Saturday May 4th, 2013 9:16 AM
The martyrs of Kent State and Jackson State didn’t ask to die. Yet, in their sacrifice they helped drive the U.S. imperialists out of Vietnam, ending the slaughter of millions and greatly improving the lives of the Vietnamese people. Likewise, they helped save the lives of American youth from continuing to be sacrificed in a war for corporate profit in Vietnam. The martyrs at Kent State were Jeffrey Miller (age 20), Allison Krause (age 19), William Schroeder (age 19), and Sandra Scheuer (age 20). The martyrs of Jackson State were Phillip Gibbs (age 21) and James Earl Green (age 17 and a student at a nearby high school).
[Photo: Aftermath of U.S. government's slaughter at Kent State]

In Remembrance of the Martyrs of Kent State, They Did Not Die in Vain!


Forty-three years ago, on May 4, 1970, National Guardsmen at Ohio’s Kent State University opened fire on students protesting the US war in Vietnam. The students were shot in the back from distances of 275 to 400 feet, giving lie to claims that the students posed a threat to the Guardsmen. Four students were murdered and nine were injured. Nobody ever did time for those murders.

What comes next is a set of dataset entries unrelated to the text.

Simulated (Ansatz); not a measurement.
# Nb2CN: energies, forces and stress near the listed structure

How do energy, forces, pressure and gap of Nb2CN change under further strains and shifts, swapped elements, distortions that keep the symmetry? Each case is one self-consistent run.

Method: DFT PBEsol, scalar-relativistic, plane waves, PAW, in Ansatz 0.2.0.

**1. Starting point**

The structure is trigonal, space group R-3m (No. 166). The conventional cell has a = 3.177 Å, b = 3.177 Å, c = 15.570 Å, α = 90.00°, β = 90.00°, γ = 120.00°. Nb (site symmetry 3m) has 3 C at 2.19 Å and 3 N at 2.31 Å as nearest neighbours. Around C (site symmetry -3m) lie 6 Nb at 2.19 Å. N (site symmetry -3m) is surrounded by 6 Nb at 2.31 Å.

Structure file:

Eleven days after Kent State, on May 15, 1970, the U.S. government carried out another slaughter of students, this time at Jackson State University in Mississippi. This was a Black University. Racists in Mississippi were outraged that Blacks were even able to attend University. The students faced regular harassment, and just eight years prior to the Jackson State Massacre the students there were forced to endure a sit-in of white racists who tried to shut the university down. On May 15th, 100 students protesting the U.S. War in Vietnam and the Kent State Massacre occupied Lynch Street. Seventy-five State Troopers attempted to break-up the demonstration, but the students fought back against teargas, nightsticks, and bayonets with rocks and bricks. According to eyewitness, the fighting ceased and the situation had then calmed when suddenly, out of the blue, the State Troopers open fire on the protesters, firing hundreds of shots at the protesters and 460 into nearby dormitories. Two students were murdered and 12 were injured.

Those two massacres by the U.S. government on U.S. soil were the beginning of the end of the U.S. slaughter of the people of Vietnam.

Before May 4th, 1970, an anti-war movement had been building in the United States. Draft-age youth and many others were increasingly impatient with the war, and an active anti-war movement helped build that kind of consciousness. People wanted the war to end, and Nixon kept promising a “light at the end of the tunnel.” On April 30, 1970, people could only see darkness when Nixon announced the invasion of Cambodia. This was the opposite of what people wanted to hear. Protests erupted on campuses that had not had them in the past, like Kent State.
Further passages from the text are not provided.